As noted in a previous Vibrant Environment blog post, on January 20, President Trump signed Executive Order 14154, Unleashing American Energy. Section 5 of the Order revoked the Council on Environmental Quality’s longstanding authority to adopt regulations implementing the National Environmental Policy Act, and directed CEQ by February 19 to “propose rescinding” its existing NEPA regulations and to issue new “guidance” to federal agencies on how to implement NEPA. On February 19, the CEQ’s remaining staff signed an interim final rule deleting “all iterations” of the NEPA regulations in toto, with an effective date of 45 days after publication in the Federal Register. On the same day, the staff also issued a guidance document.
The rulemaking notice provides for a 30-day comment period, but further states that while CEQ will consider and address public views, “such comments could not alter the President’s decision” ending the CEQ’s rulemaking authority. Further, CEQ will not consider any comments on the substance of the prior CEQ rules. It is unclear what, then, public comments might affect, except perhaps the timing.
Operating without governmentwide CEQ regulations will present formidable challenges to many agencies, as well as to permit applicants and to cooperating agencies (including state and tribal agencies). Federal agency practice has for the last 47 years been governed by each agency’s adopted NEPA procedures together with the CEQ regulations. In April 2025, however, the latter guidepost will disappear.

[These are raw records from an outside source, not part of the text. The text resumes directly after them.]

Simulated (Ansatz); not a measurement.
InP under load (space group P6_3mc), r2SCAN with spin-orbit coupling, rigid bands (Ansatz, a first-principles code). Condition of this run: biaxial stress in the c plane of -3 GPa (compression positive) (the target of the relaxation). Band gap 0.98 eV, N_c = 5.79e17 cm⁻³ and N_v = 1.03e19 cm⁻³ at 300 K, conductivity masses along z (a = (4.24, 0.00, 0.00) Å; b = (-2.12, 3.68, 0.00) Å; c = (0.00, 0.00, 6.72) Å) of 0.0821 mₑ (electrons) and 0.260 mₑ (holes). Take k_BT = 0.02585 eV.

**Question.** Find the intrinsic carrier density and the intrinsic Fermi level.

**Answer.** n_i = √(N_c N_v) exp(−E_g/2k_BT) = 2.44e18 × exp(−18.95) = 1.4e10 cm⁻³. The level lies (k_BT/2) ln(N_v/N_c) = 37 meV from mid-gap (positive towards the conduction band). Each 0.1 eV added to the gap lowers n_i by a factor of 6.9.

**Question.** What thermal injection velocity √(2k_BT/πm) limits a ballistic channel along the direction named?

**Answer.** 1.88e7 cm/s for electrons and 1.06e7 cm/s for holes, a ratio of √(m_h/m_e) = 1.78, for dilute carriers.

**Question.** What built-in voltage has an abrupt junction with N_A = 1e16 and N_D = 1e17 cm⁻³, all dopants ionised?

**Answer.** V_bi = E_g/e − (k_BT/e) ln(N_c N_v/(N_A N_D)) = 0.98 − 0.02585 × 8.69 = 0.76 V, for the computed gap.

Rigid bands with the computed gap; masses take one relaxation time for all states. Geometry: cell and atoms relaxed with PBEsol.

Many broadly applicable topics are not covered in specific federal agency NEPA implementing procedures. For example, the Forest Service’s NEPA procedures include copious cross-references to terms and requirements in the CEQ regulations, and provide that they are to be used in conjunction with the CEQ regulations. The Corps of Engineers’ NEPA procedures explicitly provide that they are “intended to be used only in conjunction with the CEQ regulations. Whenever the guidance in this regulation is unclear or not specific the reader is referred to the CEQ regulations.”
Many terms and procedures familiar to agencies appear only in CEQ regulations and not in NEPA itself, even as amended by the Fiscal Responsibility Act of 2023 (Public Law 118-5), which did add some statutory definitions, such as “environmental assessment,” “cooperating agency,” and “categorical exclusion.” Among the imperiled terms and concepts are “tiering” of environmental documents to prior documents, and requirements for “supplemental” EISs. Some agency procedures describe these, others do not. To what extent will courts and agencies rely on existing precedents based on the soon-to-be repealed regulations?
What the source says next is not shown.